Phoenix Law Enforcement Association

OFFICERS: Chief Lays Blame, PLEA Defends

On Wednesday, March 2, 2011, at 0300 hrs. Phoenix Police officers responded to a call of what ultimately turned out to be a home invasion involving multiple armed suspects at 88 Av. and Monterosa St.  Later that same morning Chief Jack Harris took the opportunity to address the media.  During this press conference Chief Harris made several statements that raise concerns.

“There are groups and people in this City right now trying to use some bean counter statistics that 250 kidnappings are not a problem but 350 is…”

This statement raises several questions, Who are the groups and people the Chief is referring to?  Could it be Sgt. Phil Roberts who sounded the alarm on flawed data well over a year ago? Could it be PLEA that actually obtained copies of almost all of the reports, read them, and discovered that only about one in four of the DR’s could actually be tied to border related violence as specified by the federal grant applications as well as sworn testimony?  PLEA has never attempted to minimize the threat posed to officers and citizens by border related home invasions and kidnappings and was sounding the alarm about this issue after the West Cypress home invasion incident that occurred in June of 2008. It was also PLEA that was and has been pushing the issue of private purchase rifles for patrol officers.  For the Chief to insinuate that certain “groups” are trying to say there isn’t a problem is ludicrous.
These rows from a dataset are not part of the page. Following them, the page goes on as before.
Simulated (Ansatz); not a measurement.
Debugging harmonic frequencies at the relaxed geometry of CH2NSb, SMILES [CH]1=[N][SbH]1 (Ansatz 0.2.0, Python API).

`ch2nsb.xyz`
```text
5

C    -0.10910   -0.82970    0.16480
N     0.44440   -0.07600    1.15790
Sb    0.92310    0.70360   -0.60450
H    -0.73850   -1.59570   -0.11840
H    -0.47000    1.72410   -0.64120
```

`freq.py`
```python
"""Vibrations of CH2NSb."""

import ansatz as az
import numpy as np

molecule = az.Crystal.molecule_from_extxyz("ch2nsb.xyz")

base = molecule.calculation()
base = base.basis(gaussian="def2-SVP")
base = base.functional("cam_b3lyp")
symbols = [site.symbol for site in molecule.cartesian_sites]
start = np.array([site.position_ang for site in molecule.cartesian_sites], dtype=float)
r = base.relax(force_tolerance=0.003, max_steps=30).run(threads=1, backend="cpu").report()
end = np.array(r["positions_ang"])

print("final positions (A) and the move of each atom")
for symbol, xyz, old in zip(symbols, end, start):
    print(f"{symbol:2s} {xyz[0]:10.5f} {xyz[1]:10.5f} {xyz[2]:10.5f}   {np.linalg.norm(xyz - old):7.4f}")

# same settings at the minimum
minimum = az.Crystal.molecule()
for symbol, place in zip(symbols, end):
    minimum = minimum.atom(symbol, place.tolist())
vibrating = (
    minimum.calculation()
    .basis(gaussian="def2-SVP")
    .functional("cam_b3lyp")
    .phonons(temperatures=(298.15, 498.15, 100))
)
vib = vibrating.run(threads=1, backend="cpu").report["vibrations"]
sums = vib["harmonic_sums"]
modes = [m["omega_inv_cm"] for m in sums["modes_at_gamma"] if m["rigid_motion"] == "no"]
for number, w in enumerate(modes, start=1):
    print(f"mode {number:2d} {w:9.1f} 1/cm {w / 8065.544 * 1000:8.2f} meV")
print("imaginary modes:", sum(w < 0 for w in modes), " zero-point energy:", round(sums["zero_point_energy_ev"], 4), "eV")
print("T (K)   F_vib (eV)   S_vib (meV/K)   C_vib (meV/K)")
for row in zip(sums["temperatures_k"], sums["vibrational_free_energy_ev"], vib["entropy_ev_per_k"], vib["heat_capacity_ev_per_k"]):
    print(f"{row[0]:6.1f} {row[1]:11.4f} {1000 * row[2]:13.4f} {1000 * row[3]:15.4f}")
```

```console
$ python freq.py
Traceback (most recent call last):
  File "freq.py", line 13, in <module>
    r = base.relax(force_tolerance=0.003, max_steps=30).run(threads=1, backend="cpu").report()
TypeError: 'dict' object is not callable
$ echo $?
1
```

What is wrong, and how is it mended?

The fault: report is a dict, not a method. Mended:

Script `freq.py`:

Does the term “bean counter statistics” refer to the federal authorities who are presently reviewing all of the data or does it refer to employees working within the police department’s own Crime Analysis Research Unit (CARU)?  PLEA recalls a case from several years ago when an officer testified under oath at a trial that they had made about 100 drug arrests.  Due to the fact that the officer only had about a year on, the defense attorney questioned this number and was ultimately able to impeach the officer on the stand due to the fact that the actual number of arrests was much lower. The Phoenix Police department ultimately fired the officer over the issue [as they should have] on the basis of integrity.  When officers fudge the numbers they are terminated, shouldn’t the same apply for managers that engage in the same conduct?

“If I did something wrong by doing that [asking the feds for money], stand by, because I’m going to do it again, and again, and again…”

Does this mean if federal authorities ultimately determine that some type of fraud or perjury was committed in the filing of the federal grant applications that the end justifies the means and that the Chief would do it “again, and again, and again”? 

“Anyone who wants these stars can come and get them, but I got news for ya, I’m not given ’em to ya, you’re gonna have to take ’em…”

The Chief is obviously aware that he is an at will employee that serves at the pleasure of the City Manager.  Is the Chief through his comments threatening the City Manager who is his immediate supervisor and more importantly the citizens of Phoenix who are the real boss?  In the world that the rank and file street officer lives in, a statement of this nature is called insubordination/defiance.

Officers Mislabeling Reports: Chief Harris is quick to lay blame at the feet of junior patrol officers for mislabeling DRs.  Nothing could be further from the truth.  Police officers regardless of experience are capable and competent enough to assign the proper title to a police report. First line police supervisors are certainly competent enough to review these reports to double check the titles and contents.  The argument of mislabeled reports is nothing but a smokescreen to shift the blame from those in police mangement who took it upon themselves to reclassify reports that were not border related kidnappings into the kidnap category to make the numbers fit.


On Thursday, March 3, 2011, at 1430 hours, City Manager David Cavazos convened a press conference at the Phoenix City Hall building to announce that he was re-assigning Chief Harris to oversee other public safety functions and Executive Assistant Police Chief Joe Yahner was appointed interim Police Chief assigned to control all police operations and required to report directly to Asst. City Manager Ed Zuercher.